Country Lore: Make Your Own Fishing Lures

A old tableware, split rings, swivels, and hooks are all you need to make your own fishing lures.

| October/November 2010

To make your own fishing lures, start with an old tablespoon or teaspoon. I stress old because if you filch a good spoon from the family silver set, someone’s going to be in trouble — although a silver-plated spoon would work well.

Next, use a hacksaw to cut off the handle close to the spoon bowl, and file the cut end smooth. Then make a long, narrow lure from the handle by cutting it to a suitable length. Drill a one-sixteenth-inch hole near both ends of the spoon and the handle. After drilling the handle lure, add a slight twist so it will wobble, imitating a minnow.
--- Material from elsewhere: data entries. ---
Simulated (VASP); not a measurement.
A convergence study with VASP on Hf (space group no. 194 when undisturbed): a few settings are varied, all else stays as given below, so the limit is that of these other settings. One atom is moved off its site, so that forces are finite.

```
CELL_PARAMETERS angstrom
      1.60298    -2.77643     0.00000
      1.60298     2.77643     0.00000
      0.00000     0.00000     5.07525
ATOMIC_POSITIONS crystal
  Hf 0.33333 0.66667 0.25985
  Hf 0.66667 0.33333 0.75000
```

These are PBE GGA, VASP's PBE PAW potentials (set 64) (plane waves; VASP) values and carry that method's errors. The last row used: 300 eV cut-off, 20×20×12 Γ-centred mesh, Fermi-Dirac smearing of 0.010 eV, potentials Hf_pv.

For each lure, slip a split ring through all four holes. Split rings, swivels, and fishing hooks can be bought anywhere fishing lures are sold. At the tip end of the spoon and the narrow part of the handle, slide a swivel through the ring. At the other end of both, slide your choice of hooks through the ring. Attach the hooks using needle-nose pliers to avoid hooking your fingers.

If you paint one side of the lure with high-quality gloss paint, it will produce contrasting colors when the lure rotates in the water. Paint the lure long before you plan to use it so there will be no paint odor.

When you catch a really large fish, be sure to casually mention to anyone nearby that you caught that monster with a spoon!